Hilton Follows Peers, Lowers Outlook
LOS ANGELES (Reuters) – Hilton Hotels Corp. on Tuesday reported second-quarter earnings that held up better than many of its peers, but lowered its outlook for the rest of the year bringing it more in line with the rest of the struggling hotel industry.
Hilton reported second-quarter net income of $76 million, or 20 cents a share, compared with $86 million, or 23 cents a share, a year earlier. Revenue fell 5 percent, to nearly $1.04 billion.
Analysts polled by market tracking firm Thomson First Call had, on average, forecast earnings of 20 cents per share, with estimates ranging from 18 cents to 21 cents.
Hilton reported total earnings before interest, taxes, depreciation, amortization and noncash items of $303 million in the quarter, down from $345 million a year ago.
But the figure that surprised investors and analysts was a 6.1 percent decline in Hilton’s average revenue per hotel room for its comparable owned properties in the quarter.
The decline was more modest than that for either of its two biggest rivals, Marriott International Inc. and Starwood Hotels & Resorts Worldwide Inc. , which reported second-quarter declines of 8 percent and 10 percent, respectively.

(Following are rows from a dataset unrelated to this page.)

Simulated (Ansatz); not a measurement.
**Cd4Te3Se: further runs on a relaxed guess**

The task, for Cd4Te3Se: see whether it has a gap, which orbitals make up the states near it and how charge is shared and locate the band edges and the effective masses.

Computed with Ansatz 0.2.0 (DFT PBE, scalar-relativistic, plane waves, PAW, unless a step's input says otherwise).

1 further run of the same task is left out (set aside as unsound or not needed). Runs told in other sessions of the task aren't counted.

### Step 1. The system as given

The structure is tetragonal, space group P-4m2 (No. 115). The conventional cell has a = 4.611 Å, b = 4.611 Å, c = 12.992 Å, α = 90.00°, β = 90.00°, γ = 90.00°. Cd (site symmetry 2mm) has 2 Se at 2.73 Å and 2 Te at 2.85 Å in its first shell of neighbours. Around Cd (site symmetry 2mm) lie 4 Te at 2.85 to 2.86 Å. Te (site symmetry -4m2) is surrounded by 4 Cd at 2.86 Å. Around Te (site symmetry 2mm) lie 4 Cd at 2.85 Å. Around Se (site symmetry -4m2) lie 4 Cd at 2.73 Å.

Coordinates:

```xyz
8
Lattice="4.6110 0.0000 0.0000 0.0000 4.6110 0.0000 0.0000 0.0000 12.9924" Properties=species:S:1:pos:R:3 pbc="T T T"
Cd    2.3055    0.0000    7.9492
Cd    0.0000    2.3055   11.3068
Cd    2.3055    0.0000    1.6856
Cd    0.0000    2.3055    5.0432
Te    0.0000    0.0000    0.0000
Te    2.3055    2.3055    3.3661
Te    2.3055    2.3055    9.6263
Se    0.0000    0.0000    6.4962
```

Earlier in the second quarter, Hilton and Marriott both said they expected average revenue per room to come in at the lower end of or below previous forecasts. Analysts blamed a stall in the industry’s fledgling recovery as an expected rebound in business travel failed to materialize.
“We are in fact seeing the gradual improvement we expected early this year, and things are getting better,” Hilton Chief Executive Officer Stephen Bollenbach said in a conference call to discuss the results. “Unfortunately, the improvement is not as fast as we originally anticipated.”
Bollenbach said Hilton is focused on rebuilding hotel occupancy, which dropped sharply as people delayed or canceled trips en masse after Sept. 11. But company officials declined to say specifically why Hilton’s hotels performed better than Starwood’s or Marriott’s in the second quarter.
The company was more in sync with its peers in announcing new third-quarter forecasts that were down sharply from previous expectations.
It said it expects third-quarter earnings of about 10 cents a share, or well below the average First Call estimate of 17 cents. It said it expects full-year 2002 earnings in the low- to mid-50 cents range, again well below the average analysts’ forecast of 62 cents.
The company said total revenue would be about flat in the third quarter from a year earlier and down 2 percent to 4 percent for the year. It said revenue per room for its owned hotels would be flat to down 2 percent in the third quarter and down in the low single digit percent range for the year.
“All things considered, Hilton’s second-quarter numbers were OK,” said J. Cogan, a senior research analyst at Banc of America Securities. “The (room revenue) environment in the second quarter was disappointing for the lodging industry.”
In a separate matter, Hilton said it took a $10 million charge in the second quarter related to the discovery of mold in its $95 million Kalia tower, part of its Hilton Hawaiian Village resort at Waikiki.
It said the charge includes an estimated impairment loss for certain fixed assets, as well as the cost for investigative work and rectification of the problem.